Stafford's game-winning score shouldn't have surprised Cowboys

With time winding down and the Lions marching down the field late in the fourth quarter, Matthew Stafford signaled for his linemen to get up to the line of scrimmage so he could spike the ball. The Lions were in the midst of a potential game-winning drive and had just gotten the ball inside the Cowboys' 1.

Everybody, including Stafford’s offensive teammates, thought the quarterback would spike the ball to stop the clock. But Stafford saw a few of the Cowboys’ defensive players almost standing up, and made a split-second decision –- he would attempt to score on a QB sneak.

And it worked to perfection. Stafford got in and the Lions went on to a 31-30 victory, scoring 24 fourth-quarter points.

It left the Cowboys stunned.

“He made a very smart play there,” Cowboys defensive lineman Jason Hatcher said. “He’s a good quarterback. He made the play when it presented itself. He kind of caught us off guard, but we did [defended] it the best we could.”

Cowboys coach Jason Garrett said Monday that is a situation his team has to handle better, from the coaching staff to the players.
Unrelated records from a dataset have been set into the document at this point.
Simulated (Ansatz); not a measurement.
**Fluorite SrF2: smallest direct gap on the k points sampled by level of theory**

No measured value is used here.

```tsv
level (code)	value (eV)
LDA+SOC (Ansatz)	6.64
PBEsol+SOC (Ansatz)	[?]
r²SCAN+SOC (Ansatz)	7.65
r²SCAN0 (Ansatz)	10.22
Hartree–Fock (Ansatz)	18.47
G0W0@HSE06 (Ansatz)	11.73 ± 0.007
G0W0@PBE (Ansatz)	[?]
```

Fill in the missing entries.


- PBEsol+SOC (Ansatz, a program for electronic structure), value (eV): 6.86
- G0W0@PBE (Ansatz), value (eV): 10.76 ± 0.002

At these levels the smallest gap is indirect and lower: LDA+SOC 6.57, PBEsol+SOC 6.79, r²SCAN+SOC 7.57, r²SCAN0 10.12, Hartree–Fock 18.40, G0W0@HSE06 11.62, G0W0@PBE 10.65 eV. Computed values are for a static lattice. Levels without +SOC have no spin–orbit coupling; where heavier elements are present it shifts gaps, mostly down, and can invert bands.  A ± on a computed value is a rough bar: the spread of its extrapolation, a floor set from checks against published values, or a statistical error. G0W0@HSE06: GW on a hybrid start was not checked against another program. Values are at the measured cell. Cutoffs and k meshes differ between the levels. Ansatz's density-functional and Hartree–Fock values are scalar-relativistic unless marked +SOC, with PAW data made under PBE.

“Everyone has to understand the possibility in that situation,” Garrett said. “There was an anticipation in some way, shape or form that they were going to spike the ball in that deal, but it’s not for us to decide that they’re going to do that. We have to decide to play football, get in stances, defend them if they want to run the ball.

“The quarterback sneak was one logical thing they could do there if they didn’t want to spike it. That’s just a great lesson for everybody and there’s a level of readiness you have to have. In some ways you think you’re ready for that kind of situation, but you have to be down. You have to be ready and we weren’t and we have to do a better job of that in that situation.”

On the play before, Stafford connected on a long pass play with Calvin Johnson, who was stopped just short of the goal line. Garrett brushed off any notion that the defensive players might have felt Johnson had scored on that play, which left them more vulnerable to Stafford’s sneak.

“It’s not our job to officiate, it’s our job to play,” Garrett said. “So you have to be ready to play certainly in a situation like that when they have no timeouts and we knew they had no timeouts and had to go the length of the field with no timeouts.”